US: FHFA House Price Index


Wed Oct 25 08:00:00 CDT 2017

Consensus Consensus Range Actual Previous Revised
M/M change 0.4% 0.1% to 0.5% 0.7% 0.2% 0.4%
Y/Y change 6.6% 6.3% 6.5%

Highlights
Home prices remain very firm, up a higher-than-expected 0.7 percent in August vs an upward revised 0.4 percent gain in July. The year-on-year rate is up 1 tenth and back near a 4-year high at 6.6 percent. The Pacific, at a yearly 9.3 percent gain, has moved out in front of the Mountain region at 8.3 percent. The Mid-Atlantic is in the rear as it often is, up however a still solid 5.0 percent.

FHFA prices have been holding over the 6 percent appreciation line all year with Case-Shiller data just below. Today's report will raise estimates for next week's Case-Shiller report.

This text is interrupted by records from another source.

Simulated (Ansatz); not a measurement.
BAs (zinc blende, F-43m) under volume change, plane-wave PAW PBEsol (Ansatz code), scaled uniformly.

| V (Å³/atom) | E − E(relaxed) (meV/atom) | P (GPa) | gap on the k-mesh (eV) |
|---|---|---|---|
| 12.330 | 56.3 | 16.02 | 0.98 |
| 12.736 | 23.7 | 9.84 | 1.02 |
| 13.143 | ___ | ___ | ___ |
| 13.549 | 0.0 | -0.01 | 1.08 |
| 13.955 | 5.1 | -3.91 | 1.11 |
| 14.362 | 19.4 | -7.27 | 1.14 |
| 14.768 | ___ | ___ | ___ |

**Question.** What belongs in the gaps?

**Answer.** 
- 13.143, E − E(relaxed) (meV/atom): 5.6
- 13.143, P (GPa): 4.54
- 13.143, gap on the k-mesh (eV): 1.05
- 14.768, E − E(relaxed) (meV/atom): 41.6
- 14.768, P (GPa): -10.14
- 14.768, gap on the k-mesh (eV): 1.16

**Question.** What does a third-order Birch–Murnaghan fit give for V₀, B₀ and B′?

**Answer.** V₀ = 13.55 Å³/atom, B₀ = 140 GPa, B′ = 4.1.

Market Consensus Before Announcement
Appreciation in home prices has been perhaps this year's best economic story, running at roughly a 6 percent annual rate and giving an important lift to household wealth. Yet appreciation has been slowing in recent months in line with weakness in home sales. The FHFA house price index managed only a 0.2 percent monthly gain in July with the rate expected to rise to 0.4 percent in August.

Definition
The Federal Housing Finance Agency (FHFA) House Price Index (HPI) covers single-family housing, using data provided by Fannie Mae and Freddie Mac. The House Price Index is derived from transactions involving conforming conventional mortgages purchased or securitized by Fannie Mae or Freddie Mac. In contrast to other house price indexes, the sample is limited by the ceiling amount for conforming loans purchased by these government-sponsored enterprises (GSE). Mortgages insured by the FHA, VA, or other federal entities are excluded because they are not "conventional" loans. The FHFA House Price Index is a repeat transactions measure. It compares prices or appraised values for similar houses.



Description
Home values affect much in the economy - especially the housing and consumer sectors. Periods of rising home values encourage new construction while periods of soft home prices can damp housing starts. Changes in home values play key roles in consumer spending and in consumer financial health. During the first half of this decade sharply rising home prices boosted how much home equity households held. In turn, this increased consumers' ability to spend, based on wealth effects and from being able to draw upon expanding home equity lines of credit.

With the onset of the credit crunch in mid-2007, weakness in home prices has had the reverse impact on the economy. New housing construction has been impaired and consumers have not been able to draw on home equity lines of credit as in recent years. But an additional problem for consumers is that a decline in home values reduces the ability of a home owner to refinance. During 2007, 2008, and into 2009 this became a major problem for subprime mortgage borrowers as adjustable rate mortgages reached the end of the low, "teaser rate" phase and ratcheted upward. Many subprime borrowers had bet on higher home values to lead to refinancing into an affordable fixed rate mortgage but with home equity values down, some lenders balked at refinancing subprime borrowers.